Dong Zhongshu and Philosophy:
In his reconciliation of Mencius' and Xun Xi's positions, Dong Zhongshu claims that both nature and nurture are required for goodness. This reconciliation rests on the claim that everything participates in a kind of dualism. Thus, humans have "both humanity and greed." Dong Zhongshu elaborates on this claim by drawing the distinction between a thing's potential and its actuality. Thus, he can agree with Mencius that humans have the potential for good (just as we have potential for evil). However, this potential is not sufficient to make a person actually good. Thus, he tends toward Xun Zi's views when he suggests that proper environment, influence and activity is also necessary to realize that potential.

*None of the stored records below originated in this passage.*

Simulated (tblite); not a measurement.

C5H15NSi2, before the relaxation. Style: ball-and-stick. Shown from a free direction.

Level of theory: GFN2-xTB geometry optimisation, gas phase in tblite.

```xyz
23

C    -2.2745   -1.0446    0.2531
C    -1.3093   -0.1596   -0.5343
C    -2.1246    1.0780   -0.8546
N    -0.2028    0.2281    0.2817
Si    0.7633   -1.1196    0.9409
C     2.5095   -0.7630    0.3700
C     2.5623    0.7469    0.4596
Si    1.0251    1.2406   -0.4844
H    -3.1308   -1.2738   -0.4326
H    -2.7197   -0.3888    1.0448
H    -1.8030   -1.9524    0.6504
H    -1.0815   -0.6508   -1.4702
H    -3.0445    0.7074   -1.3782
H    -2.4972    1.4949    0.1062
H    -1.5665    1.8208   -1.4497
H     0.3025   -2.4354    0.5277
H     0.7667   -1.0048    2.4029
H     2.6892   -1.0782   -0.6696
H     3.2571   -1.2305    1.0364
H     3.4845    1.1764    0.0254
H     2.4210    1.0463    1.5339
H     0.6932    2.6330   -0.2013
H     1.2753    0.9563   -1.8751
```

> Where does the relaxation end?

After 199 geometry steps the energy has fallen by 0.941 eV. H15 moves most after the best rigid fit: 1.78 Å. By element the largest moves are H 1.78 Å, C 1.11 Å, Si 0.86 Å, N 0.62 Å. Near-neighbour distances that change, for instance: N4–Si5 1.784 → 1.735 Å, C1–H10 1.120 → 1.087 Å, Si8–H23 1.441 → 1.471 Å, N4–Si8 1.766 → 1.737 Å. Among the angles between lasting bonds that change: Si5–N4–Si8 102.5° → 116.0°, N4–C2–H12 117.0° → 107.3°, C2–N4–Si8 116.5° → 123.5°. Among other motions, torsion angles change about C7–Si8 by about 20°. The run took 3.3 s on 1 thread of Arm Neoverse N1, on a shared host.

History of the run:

Again, note the lack of evidence or reason for his claims. Dong Zhongshu's claims about a universal dualism seem convincing at first glance, however, there is little evidence to suggest that there is any real dual nature to the universe. Indeed, why cannot the universe have numerous fundamental attributes? Furthermore, to reason from a dualistic aspect of the universe to a similar dualism in human nature seems to commit the fallacy of division--drawing a conclusion about a part based on aspects of the whole. Even though some of his discussion of potentiality and actuality parallels Aristotle's work, Dong Zhongshu's lacks the conceptual analysis and detailed argumentation that makes Aristotle's views so much more powerful than those of just another 'thinker.' Furthermore, the lack of argument and the reference to "heaven" gives this particular piece some amount of religious overtone.
Although, Dong Zhongshu says that humans are better than animals and should thus be evaluated according to different standards, there is little formal reasoning to connect this claim to his dualist view of human nature.